Photo: SpaceX

SpaceX launched 60 of its internet-beaming Starlink satellites to orbit on Thursday night from Cape Canaveral, marking the first launch of its kind for the Elon Musk-founded company.

Why it matters: Starlink is SpaceX's big move into the satellite internet market. The company hopes to one day have a constellation of thousands of satellites in orbit, beaming broadband internet around the globe, particularly to areas without reliable coverage now. Musk thinks that revenue from Starlink has the potential to help fund the company's big plans for the future, including a possible city on Mars or base on the Moon.

Details: The Falcon 9 rocket launched from Cape Canaveral Air Force Station at 10:30 ET, and the first booster returned for a smooth landing on a drone ship in the Atlantic Ocean about 10 minutes after launch, after sending the satellites to orbit.

  • This was the booster's third trip to space, according to SpaceX, after launching one mission earlier this year and another in 2018.
  • That kind of reusability is key to SpaceX's business plan, which hinges on driving down the cost of launching payloads to space by reusing hardware multiple times.
  • It should take about 30 launches of 60 Starlink satellites each to get global coverage, according to SpaceX, with minor coverage possible with seven total launches.

The catch: Musk admits that it's possible that not all of the Starlink satellites launched in this batch will work.

  • While SpaceX did send two prototype satellites to space in 2018 to test some of the Starlink technology, this launch marks the first time the company has launched production satellites to orbit for the project.
  • “This was one of the hardest engineering projects I’ve ever seen done, and it’s been executed really well," Musk said during a press call ahead of the launch last week.

Context: SpaceX isn't the only company hoping to provide global broadband coverage using a mega-constellation of satellites. Companies like OneWeb and Amazon's Project Kuiper are planning to launch their own spacecraft to orbit in the coming years. This puts Musk in direct competition with Amazon billionaire Jeff Bezos, who owns the space company Blue Origin.

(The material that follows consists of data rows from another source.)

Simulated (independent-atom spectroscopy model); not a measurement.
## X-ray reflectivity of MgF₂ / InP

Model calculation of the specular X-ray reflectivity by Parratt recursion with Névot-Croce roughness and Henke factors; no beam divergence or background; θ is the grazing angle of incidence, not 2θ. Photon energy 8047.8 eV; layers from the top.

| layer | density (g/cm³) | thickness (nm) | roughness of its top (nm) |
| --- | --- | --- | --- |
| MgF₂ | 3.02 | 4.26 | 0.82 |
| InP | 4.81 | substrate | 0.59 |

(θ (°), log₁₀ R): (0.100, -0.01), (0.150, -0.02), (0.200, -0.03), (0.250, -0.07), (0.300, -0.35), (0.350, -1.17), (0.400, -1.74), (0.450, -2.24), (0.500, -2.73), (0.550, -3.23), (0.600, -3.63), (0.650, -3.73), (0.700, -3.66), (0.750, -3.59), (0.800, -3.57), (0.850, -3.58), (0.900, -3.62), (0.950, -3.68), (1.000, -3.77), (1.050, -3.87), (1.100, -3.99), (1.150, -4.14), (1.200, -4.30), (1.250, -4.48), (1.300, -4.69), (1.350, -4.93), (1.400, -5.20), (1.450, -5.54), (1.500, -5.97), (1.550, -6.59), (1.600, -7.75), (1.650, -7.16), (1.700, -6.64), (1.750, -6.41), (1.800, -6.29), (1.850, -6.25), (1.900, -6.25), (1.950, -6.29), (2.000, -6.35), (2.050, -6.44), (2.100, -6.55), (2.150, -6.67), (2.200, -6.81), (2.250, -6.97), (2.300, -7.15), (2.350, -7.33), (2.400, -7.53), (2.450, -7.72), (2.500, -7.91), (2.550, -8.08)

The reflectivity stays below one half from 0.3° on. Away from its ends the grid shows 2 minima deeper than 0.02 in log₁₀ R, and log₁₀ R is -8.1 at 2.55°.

  • For his part, Musk welcomes the competition, saying he's a proponent of consumers having "the best possible range of prices."
  • Musk even went so far as to say that SpaceX would consider launching spacecraft for other satellite internet companies as well.

But, but, but: The business case for these mega-constellations still isn't a sure thing. Even if more than one constellation can survive in the marketplace, they will still face competition from each other and other terrestrial options — like 5G networks.